The fighting came hours after suicide bombers killed 137 people in the national capital Sanaa, in coordinated attacks claimed by Islamic State, an al Qaeda offshoot that controls swathes of Syria and Iraq.
Fighters from Al Qaeda in the Arabian Peninsula (AQAP) were forced to withdraw late on Friday night from al-Houta after holding it for several hours, the officials and residents said. Two army brigades then entered the city, capital of Lahj Province.
There were no reports of any militant casualties.
Houta is only 30 km (20 miles) from the Indian Ocean port of Aden, where President Abd-Rabbu Mansour Hadi has temporarily based the government since he escaped from weeks of house arrest in Sanaa by Houthi militia, which controls the Yemeni capital.

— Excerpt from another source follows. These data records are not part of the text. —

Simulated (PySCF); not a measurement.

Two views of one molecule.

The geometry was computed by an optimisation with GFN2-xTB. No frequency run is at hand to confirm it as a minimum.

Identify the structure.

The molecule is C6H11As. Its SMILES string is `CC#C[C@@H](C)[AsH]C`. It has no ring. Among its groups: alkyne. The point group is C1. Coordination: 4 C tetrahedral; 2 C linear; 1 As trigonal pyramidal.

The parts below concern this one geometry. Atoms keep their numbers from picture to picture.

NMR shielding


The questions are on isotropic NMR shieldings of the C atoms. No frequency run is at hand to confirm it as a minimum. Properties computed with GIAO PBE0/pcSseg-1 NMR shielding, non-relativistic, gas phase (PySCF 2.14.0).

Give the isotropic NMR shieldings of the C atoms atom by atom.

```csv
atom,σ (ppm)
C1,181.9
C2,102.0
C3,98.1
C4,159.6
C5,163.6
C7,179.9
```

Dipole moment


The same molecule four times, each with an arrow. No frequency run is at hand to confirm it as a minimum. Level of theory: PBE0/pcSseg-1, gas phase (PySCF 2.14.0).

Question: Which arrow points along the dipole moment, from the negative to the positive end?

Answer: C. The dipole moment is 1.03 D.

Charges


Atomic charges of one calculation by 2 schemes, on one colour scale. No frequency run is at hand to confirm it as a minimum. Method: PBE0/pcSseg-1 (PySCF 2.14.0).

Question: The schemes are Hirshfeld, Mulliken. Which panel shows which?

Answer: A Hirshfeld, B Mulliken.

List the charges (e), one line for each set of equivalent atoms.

Yemen has been hurtling towards civil war since last year when the Houthis advanced from their northern heartland, further undermining the country's tenuous internal security and creating more space in which AQAP can operate. In the past two days, unidentified warplanes have bombed the palace in Aden that Hadi has been using.
Western countries and Yemen's Gulf neighbors see AQAP as the most dangerous al Qaeda branch after its efforts to bomb international airliners and launch cross-border raids into top oil exporter Saudi Arabia. Washington has been waging a drone air war against the militants in Yemen.